Both expert knowledge and SDMs aim to present binary state of species distributions (either occupied or unoccupied) but using different methods (Hurlbert and Jetz 2007; Mainali et al. 2020). We found that the greater rhea distribution generated by the experts and by the SDM agreed on an important point: both resulted in a realized area of occupancy in almost the complete extent of the Pampa biome. The Pampa biome is a region of flat land originally covered by large extents of open grassland (Boldrini 2009). The greater rhea is well adapted for such a habitat with its long neck and legs to escape predators, allowing it to thrive (Bellis et al. 2004). Its long neck enables it to see over large distances and remain vigilant to predators. It is described as a cursorial bird, so it is well adapted for running long distances over open grasslands and can reach speeds of up to 60 km/h (Abourachid and Renous 2000). It has also been described as having a large home range within natural grasslands (11 km2) driven by the availability of its main food source, wild dicots, which tend to be found in low densities within grasslands meaning the birds often have to travel further afield to feed (Bellis et al. 2004).

Nonetheless, the greater rhea distribution maps from the SDM and the expert knowledge differ in the following aspects: (1) the SDM estimated a broader occurrence in the municipalities of highland grasslands (northeastern RS), medium plateau, and close to the Uruguay River, and (2) experts declared occurrence in the southeast and central RS mountain ranges, and in the west portion of the Uruguay river coast. Possible sources of disparity may have arisen due to (i) false negative results from experts in the Atlantic Forest; (ii) false positive results from experts in the Pampa, mainly along the limits between the Pampa and Atlantic Forest; and (iii) an omission of important variables within the SDMs (see below). First, although the Atlantic Forest is predominantly covered by forests, a habitat not suitable for the species (Souza Jr et al. 2020), it is possible to find natural grassy landscapes and grassland-forest mosaics potentially suitable for the greater rhea in northeastern and middle plateau of RS (Boldrini 2009). Second, expert maps included unsuitable areas not occupied by the species in the eastern Pampa, which might include more forested areas found along the hills in the southernmost limits of the Atlantic Rainforest.

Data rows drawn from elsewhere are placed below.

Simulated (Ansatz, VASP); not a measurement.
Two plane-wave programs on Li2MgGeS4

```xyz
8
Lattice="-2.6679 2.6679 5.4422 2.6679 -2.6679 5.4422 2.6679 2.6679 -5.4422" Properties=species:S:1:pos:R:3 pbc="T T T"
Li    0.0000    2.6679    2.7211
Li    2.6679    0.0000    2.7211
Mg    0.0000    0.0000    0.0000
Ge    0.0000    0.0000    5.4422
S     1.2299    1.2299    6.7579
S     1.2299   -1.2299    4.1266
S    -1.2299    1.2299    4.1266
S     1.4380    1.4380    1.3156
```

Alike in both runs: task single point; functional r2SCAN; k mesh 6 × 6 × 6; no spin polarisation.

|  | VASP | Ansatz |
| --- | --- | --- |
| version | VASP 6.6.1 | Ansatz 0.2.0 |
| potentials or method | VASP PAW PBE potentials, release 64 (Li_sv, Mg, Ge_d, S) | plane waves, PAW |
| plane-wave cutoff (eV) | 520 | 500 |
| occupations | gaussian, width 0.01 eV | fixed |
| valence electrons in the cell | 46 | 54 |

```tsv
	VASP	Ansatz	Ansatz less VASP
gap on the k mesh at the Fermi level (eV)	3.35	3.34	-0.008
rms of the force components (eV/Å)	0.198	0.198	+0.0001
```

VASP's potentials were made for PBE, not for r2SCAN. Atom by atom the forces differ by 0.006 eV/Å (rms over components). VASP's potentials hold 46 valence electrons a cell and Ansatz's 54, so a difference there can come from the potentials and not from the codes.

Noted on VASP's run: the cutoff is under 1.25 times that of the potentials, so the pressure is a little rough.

Third, we found a strong effect of the spatial component on greater rhea occurrence. Spatial autocorrelation can be introduced by two different factors (that unfortunately cannot be distinguished based on detection/non-detection data), namely omission of important site covariates, and biotic processes such as dispersal and conspecific attraction (Legendre 1993; Dormann et al. 2007). Important covariates that might vary in space and shape species distribution can be the expansion of agriculture towards northern RS, where large extents of open habitats (crop fields) were created and are used by the greater rhea. Perhaps the species is expanding its range within RS alongside the agriculture expansion, an effect that cannot be detected with static site-occupancy models but was already noticed in RS and in other Brazilian states (Miranda 2021). Also, the species move across large geographic areas when searching for dense and tall grasslands to reproduce (Erize and Villafañe 2017). Such spatiotemporal dynamics are not explained by habitat covariates but might be represented by the spatial autocorrelation component. Therefore, although habitat covariates may not be necessary to explain the geographic distribution of the greater rhea in RS, it is essential to monitor its populations and track changes in its preferred habitat to accurately identify and analyze population dynamics over time.

The conservation of Pampean grasslands can be greatly aided by the definition of a flagship species. This type of species can help increase interest from citizens and governments to support and fund conservation efforts (Simberloff 1998; Walpole and Leader-Williams 2002). When these species are protected, this can in turn ensure the protection of the wider landscape and other species that rely on it (Walpole and Leader-Williams 2002). The greater rhea is an unusual bird due to its morphology and large size, its large home range, and interesting breeding behavior. The species is also classified globally as “Near Threatened” (BirdLife International 2016), predominantly due to the loss of the grassland habitat, illegal hunting (for their feathers, meat, and skin), egg collection, and predation by felids and feral dogs (Sales 2006). Being a species of conservation importance, the greater rhea could be considered as an effective flagship species for the conservation of the Pampa habitat within Brazil.

Using expert knowledge and data integration models based on citizen-science data, which produced maps showing the area of greater rhea occupancy, we highlighted that (i) regions in which both SDM and experts agreed about the greater rhea distribution can be useful and form the core areas for future conservation efforts, and can be targeted by studies considering parameters such as population size and survival; and (ii) regions where the SDM and expert knowledge differed should be the focus of further sampling effort. Acknowledging the possibility of false negatives in observations (MacKenzie et al. 2002; Kéry et al. 2013; Guillera-Arroita et al. 2015; Guélat and Kéry 2018) is crucial for minimizing statistical uncertainty. This cannot be achieved with expert-based range maps or by the aggregation of different datasets. Therefore, the collaboration of experts, ecologists, and citizen scientists in mapping species distribution over space and time is encouraged to produce an informative source of evidence for planning species management and conservation.